Live Review: Nick Mulvey - Union Chapel, London 18/06/2025

Nick Mulvey charms the Union Chapel.

Opening for Nick Mulvey at the beautifully serene Union Chapel, the ever-jovial Jerub delights the crowd with his new single ‘Hold My Breath’, which was released on Friday. Baring his soul both in his lyrics and to the crowd in his candid commentary between songs, he describes how the track is inspired by the feeling of “Holding onto something in your life that doesn’t make you feel good anymore”. His lyrics show a maturity that almost feels beyond his 24 years as he sings: ‘Are you still searching for the love you never knew? Are you still hurting when it's time to let it go?’. Playing a hugely heartfelt set, he has quite a following in the audience tonight who are clearly wooed by his powerful tunes. After performing at the Kings coronation concert in 2023 the Nottingham based singer continues to be on the up.

Entering the stage to huge excitement from the crowd, Cambridge based folk favourite Nick Mulvey kicks off the set with the rousing ‘River To The Real’, the poignant lines ‘I don’t care what they say, I gave my guns away’ seemingly speaking to the sentiment of not having defensive negative people around you, and learning to ignore it. The soul-searching poetry of the words: ‘Know, do we know how/ how could this go / And how good it could be?’ feels like it strikes a chord with the many couples in the crowd tonight.



On this second of his two sold out nights at Islington’s Union Chapel, this tour marks the release of his latest album ‘Dark Harvest Pt. 1’ earlier this month. As Mulvey described himself in February earlier this year: “For me Dark Harvest Part 1 tracks the descent and grief that hit me in the last three years, during the losses and challenges I faced. Often brutal, these years have tenderised me, as I know they have others. Making this music carried me through. Dark Harvest is the first fruits after a deep winter, songs that tell of a new creation and a clarified faith.  Back when I was at the hardest point, when I was on my knees, a friend said to me, “There will be a ‘dark harvest’ to all of this Nick, there will be treasure from these struggles”. And she was right.”

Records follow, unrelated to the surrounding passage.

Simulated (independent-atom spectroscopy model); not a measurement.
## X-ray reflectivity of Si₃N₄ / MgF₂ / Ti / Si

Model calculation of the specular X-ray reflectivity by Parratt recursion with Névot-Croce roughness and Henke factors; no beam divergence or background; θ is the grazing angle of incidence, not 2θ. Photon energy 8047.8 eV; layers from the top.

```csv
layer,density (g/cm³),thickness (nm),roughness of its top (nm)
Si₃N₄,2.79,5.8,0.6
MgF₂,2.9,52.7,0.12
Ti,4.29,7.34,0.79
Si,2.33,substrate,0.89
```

Addressing the crowd, Nick nostalgically says: “This one goes way back to 2014, as he introduces the exquisitely evocative ‘Cucurucu’, which has the captivated audience passionately singing along to every word. On the gloriously upbeat Irish folk tinged ‘Holy Days’, the jauntier change of pace displays Mulvey’s natural ability to write a song with a heavy subject matter but sound simultaneously joyful, as the high pitched, melodic instrumentals juxtapose the bitter sweet lyrics describing tears and yearning for someone.

‘Dark Harvest’ sounds wonderfully apt in this celestial set with Mulvey’s almost ethereal wooing vocals that opens the song, combined with the romanticism of the line ‘I want to kiss you in the shadows’ evoking a real atmosphere.



Telling a truly compelling story behind the inspiration of ‘Nothing Lasts Forever’, he describes how when he was really struggling he used to go and stay at his friend’s Uru’s outhouse on the sofa. One day when he was staying there, his friend said: “There’s a carpenter coming called Lee to do some work on the kitchen cabinets”. Mulvey said when the carpenter turned up, “I was just sitting there crying, writing a song with my guitar, in a glorious snotty flood of emotion, and Lee stooped, put down his tools, looked at him and said: “Are you ok? Woman is it?” and I said “Yeah”, and Lee passed and simply said: “Nothing Lasts Forever”. Both making the crowd roar with laughter and pause in silence to reflect on his story, he sings the song with an immense energy that matches his natural charisma.

A storming three song encore is rounded off with ‘Fever To The Form’, the opening verse ‘So whether music or madness/ Live by one of the two/ By one of the two’ epitomising the songwriting genius of Nick Mulvey, and leaving the crowd utterly compelled by his glorious performance.